EDITOR'S NOTE: This is the second in a three-part series looking at how laws passed in this summer's state legislative session will affect local homeowner's associations.

Last week, we looked at seven recent laws that affect our Las Vegas communities. This week, we will look at

SB 39 — Effective Oct. 1. Associations that were formed under Nevada Revised Statutes 82 or NRS 84 had been exempt from paying the state business license fee for years. For whatever reason, the Legislature forgot to include NRS 81, which is another nonprofit organization body of law. This new law now includes associations formed under NRS 81 to be exempt from the business license fee, which was $200 a year (under the new tax laws passed this legislative session, the fee has substantially increased).

SB 483 — Effective Oct. 1. This law applies to only a few homeowner associations that have an operating budget of more than $4 million. You will need to meet with your certified public accountant or your attorney, as your association will not be exempt out of the gross income tax.

AB 386 — Effective Oct. 1. This was a very important bill for most of the associations, especially in Southern Nevada, pertaining to squatters. Many readers sent in questions pertaining to squatters living within their communities, asking how they could be removed. The problem was that civil law was not in sync with criminal law. The new law establishes the criminal offenses of housebreaking, unlawful entry and unlawful re-entry. This new law does not cure all but it is a good start. The owner of the home has to file the complaint. The association cannot, which means in some cases, the association will have to hunt down the homeowner, some of whom have abandoned their homes and have left the state. If a complaint is filed, the police will be able to arrest the squatters. The law carries penalties from a misdemeanor to felonies for those squatters who return to occupy the same home. For more information, email officer Malcolm Napier of the Metropolitan Police Department at M14459@LVMPD.com.

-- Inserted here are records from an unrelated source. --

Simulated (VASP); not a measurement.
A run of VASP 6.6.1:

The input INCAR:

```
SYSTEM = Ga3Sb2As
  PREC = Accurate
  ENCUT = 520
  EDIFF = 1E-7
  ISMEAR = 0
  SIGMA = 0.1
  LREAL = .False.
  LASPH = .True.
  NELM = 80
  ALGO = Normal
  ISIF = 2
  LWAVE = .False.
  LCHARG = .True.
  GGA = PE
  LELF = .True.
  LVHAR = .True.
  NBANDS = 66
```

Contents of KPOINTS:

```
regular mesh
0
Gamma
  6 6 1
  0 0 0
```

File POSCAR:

AB 192 —Effective Oct. 1. I know that some of my readers will not be happy with this new law, which pertains to the developer's control over associations. The new law changes the period of time for this control. For homeowner associations with less than 1,000 units, the builder's control terminates 60 days after the conveyance of 75 percent of the units. This does not change the law whereby after the conveyance of 25 percent of the units, that at least one member of the board and no less than 25 percent of the members of the board must be elected by the unit owners other than the developer

The builder would hand the HOA over to the homeowners in associations with 1,000 units or more, 60 days after the conveyance of 90 percent of the units have been delivered to homeowners. To offset such a potentially long period of time the developer is in control of the homeowner association, 60 days after the conveyance of 15 percent of the units to homeowners, at least one member and not less than 25 percent of the members on the board must be elected by the unit owners other than the developer.

AB 141 — Effective Oct. 1. This is one of a series of laws passed as a result of the Nevada Supreme Court decision pertaining to the extinguishing of a mortgage. The previous law required that a copy of the notice of default and election to sell a home be mailed only to holders of certain security interests if the holders had notified the association of their security interests 30 days before the notice. This requirement has been rescinded, and now places the burden on the association and its collection company to mail the notice of default and election to all holders that have a security interest on the home (loans, equity loans, lines of credit, mortgage, etc).

It should be noted that the state legislators did respond to the multiple testimony of the difficulty of associations in finding out which lenders and which contact persons needed to receive their notices.

SB 306 — Effective Oct. 1. Lenders who are licensed, registered or authorized to conduct business in Nevada that are the mortgagees or beneficiaries of deeds of trusts under residential mortgage loans shall provide to the Division of Financial Institutions the name, street address and any other contact information of a person to whom an association can contact in order to serve notices per NRS 116.3116 to 116.31168 inclusive (foreclosure processes).

The Division of Financial Institutions will be required to maintain on its website, this information, prominently displayed or a link to the information being provided by the lenders. One caveat to all is that your collection company should make a copy of the information on the website, especially as to date copied from the website in order to show that the servicing of the notice to the lender was based upon the information provided by the lender, as a precaution since lenders can and do change their website and could claim that the notices were improperly served.

AB 183 — Effective Oct. 1. This law establishes a penalty up to $500, plus attorney fees and any other actual damages, to the grantor or any senior lien holder if the grantee for a deed in lieu of foreclosure sale fails to record the deed within 30 days. There are cases whereby the lender does not complete a foreclosure sale but accepts a deed from the borrower, in which the borrower, in essence, surrenders ownership of the property. The law requires the lender to record that deed.

SB 377 — Effective July 1. When a homeowner pays her property taxes, it includes the percentage of the taxable value of the common elements, such as land (parks) and buildings (clubhouses). This law requires the association to provide information to the county assessor to assist in identifying the community units to which the taxable value of the common elements is to be allocated. If the association fails to provide that information, the property taxes on the common elements must be paid by the person or the association that is the owner of the common elements.